PTSB to defer decision on sale of €900m of split mortgages

Bank to postpone making a choice until ECB issues guidance on loans

PTSB’s chief risk officer, Stephen Groarke, said the bank had been in talks with the ECB about reclassifying split mortgages as performing loans. Photograph: Alan Betson/The Irish Times
PTSB’s chief risk officer, Stephen Groarke, said the bank had been in talks with the ECB about reclassifying split mortgages as performing loans. Photograph: Alan Betson/The Irish Times

Permanent TSB (PTSB) will defer a decision on whether it can pull the sale of €900 million of split mortgages until it receives formal guidance from the European Central Bank (ECB) on how the loans could be reclassified as performing assets.

It follows comments from the head of the ECB’s Single Supervisory Mechanism (SSM) banking supervisory arm, Daniele Nouy, on Monday, when she said that split mortgages could be removed from the bank’s non-performing loans (NPLs) pot under certain conditions.

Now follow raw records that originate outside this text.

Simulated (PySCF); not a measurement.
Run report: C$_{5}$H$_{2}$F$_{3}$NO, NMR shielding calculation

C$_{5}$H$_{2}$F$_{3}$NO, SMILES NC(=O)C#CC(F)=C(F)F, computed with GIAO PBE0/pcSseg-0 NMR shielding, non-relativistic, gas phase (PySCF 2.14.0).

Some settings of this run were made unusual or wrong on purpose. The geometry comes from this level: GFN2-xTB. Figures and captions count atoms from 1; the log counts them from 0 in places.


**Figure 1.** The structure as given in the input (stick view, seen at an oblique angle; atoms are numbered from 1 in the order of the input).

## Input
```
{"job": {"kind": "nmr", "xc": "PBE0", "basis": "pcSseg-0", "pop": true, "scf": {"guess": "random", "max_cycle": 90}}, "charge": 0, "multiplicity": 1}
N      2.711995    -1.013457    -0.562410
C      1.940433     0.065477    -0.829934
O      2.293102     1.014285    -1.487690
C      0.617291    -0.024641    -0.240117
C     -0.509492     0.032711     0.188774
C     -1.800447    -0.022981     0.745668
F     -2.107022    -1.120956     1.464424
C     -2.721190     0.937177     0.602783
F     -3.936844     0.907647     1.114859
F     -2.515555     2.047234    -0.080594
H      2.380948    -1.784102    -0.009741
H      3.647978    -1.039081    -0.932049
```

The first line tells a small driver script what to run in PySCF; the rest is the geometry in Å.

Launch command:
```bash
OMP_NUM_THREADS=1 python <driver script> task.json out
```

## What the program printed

The bank has earmarked some €900 million of split mortgages for sale as part of a €3.7 billion portfolio of NPLs put in the market in February to help lower the bank’s bad-debt ratio from 26 per cent to the European Union average of about 5 per cent over the medium term.

PTSB’s version of split mortgages, where repayments on a portion of the loan are put on ice until a future date, are currently classified as NPLs under European regulatory guidance.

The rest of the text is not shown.